Mmusi Maimane says he is looking forward to grilling the president. (Waldo Swiegers/Bloomberg/Getty Images)
Democratic Alliance leader Mmusi Maimane believes laying a complaint with the public protector’s office against President Cyril Ramaphosa was the right thing to do.
It is his grievance over a R500 000 donation by utilities company African Global Operations, formerly known as Bosasa, to Ramaphosa’s ANC presidential campaign that has raised the political temperature to its current nearly untenable state.
The president came into power on a ticket of clean governance and a zero-tolerance approach to corruption.
Since then, Bosasa’s alleged role in state capture has been laid bare at the Zondo commission. There are also allegations Ramaphosa’s son Andile benefited from Bosasa contracts after he won the ANC presidency.
After Maimane’s grievance, Mkhwebane found that Ramaphosa violated the executive ethics code by not disclosing campaign fund contributions while he was still deputy president and an MP.
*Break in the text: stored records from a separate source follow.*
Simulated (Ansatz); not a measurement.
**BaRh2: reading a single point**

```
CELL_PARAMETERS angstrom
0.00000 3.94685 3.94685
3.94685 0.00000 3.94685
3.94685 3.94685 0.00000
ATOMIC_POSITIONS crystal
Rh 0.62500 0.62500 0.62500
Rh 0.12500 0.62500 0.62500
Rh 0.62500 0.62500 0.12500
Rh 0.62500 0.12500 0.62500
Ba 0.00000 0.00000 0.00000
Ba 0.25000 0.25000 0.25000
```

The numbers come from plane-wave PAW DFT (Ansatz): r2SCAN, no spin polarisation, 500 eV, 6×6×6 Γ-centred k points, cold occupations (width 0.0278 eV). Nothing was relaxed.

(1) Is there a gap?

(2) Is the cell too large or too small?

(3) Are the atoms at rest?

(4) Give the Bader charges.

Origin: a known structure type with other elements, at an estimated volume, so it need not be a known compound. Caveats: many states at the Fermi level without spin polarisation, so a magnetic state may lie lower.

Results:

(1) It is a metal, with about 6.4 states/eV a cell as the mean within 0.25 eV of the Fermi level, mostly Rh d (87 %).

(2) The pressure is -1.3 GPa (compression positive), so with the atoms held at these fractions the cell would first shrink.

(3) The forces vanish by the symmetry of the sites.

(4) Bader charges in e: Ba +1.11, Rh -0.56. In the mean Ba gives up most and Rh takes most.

The public protector’s report also detailed a campaign war chest of hundreds of millions of rands for the then presidential hopeful.
Ramaphosa has taken the report on judicial review, but damage to his anti-corruption stance has already been done. And, although Maimane’s complaint has weakened the president, the DA also wants to remove the public protector.
The party said she has a low grasp of the duties of her office, and points to several reports that have been overturned by courts as evidence that she’s not fit for the office.
Maimane said he believes in the office of the public protector more than he does Mkhwebane herself.
He’s confident that she won’t continue in her job with the growing number of court judgments against her: “There’s no denying that she’s unfit to hold office. But she still has an important institution in law. And I can’t take away those basic facts. So we’ll push for her to be removed. But it’s not going to be a question of weeks or days, it’s a question of months.”
Maimane said he’s delayed laying criminal charges against Ramaphosa until after a judicial review of Mkhwebane’s findings into Ramaphosa is complete.
But the DA leader believes an independent, criminal probe is needed to look into the vast amounts of money that went into the CR17 campaign.
“If the NPA can investigate that, then the NPA must investigate. Because this Bosasa issue deserves an inquiry all on its own,” he said.
Maimane is aware of the potential ramifications of this test of Ramaphosa’s presidency, with people in opposing ANC factions waiting for a chance to remove him from office: “The political moment is that South Africans are anxious about [deputy president] DD Mabuza, and the EFF [Economic Freedom Fighters]. There are big fears that if Cyril goes then we have DD. Then we are all at war.”
But Maimane said he won’t come out as a guardian of the Ramaphosa presidency: “The ANC has brought us to this point. You are asking us to be the defenders of Ramaphosa from his own party. That’s madness. We are going to be in this movie for forever and a day. The sooner we realise we need to live in a post-liberation movement, post-ANC movement, where we can form better alliances for the people of this country [the better].”
He said the past week’s events have greatly affected perceptions of Ramaphosa’s “new dawn”, and the influence of money in politics.
“The president is under real pressure. He’s cast his whole line and has to depend on this judicial review. One cannot deny that the ANC’s presidency went for R400-million. That’s more than what we spent on the election engaging with 57-million South Africans. [Ramaphosa] used that to engage with 4 000 voting ANC delegates. What was that money for?”
The DA leader said he looks forward to asking Ramaphosa directly about his campaign finances and allegations of funds for favours for his son. He will get an opportunity to do just that when the president returns to the National Assembly after the upcoming winter recess to answer MPs questions.
“He’s certainly got questions to answer. I will not be shying away from these matters. He can’t mislead Parliament. He can’t launder money, in my view. And things will become uncomfortable. This is the question he must answer,” Maimane said.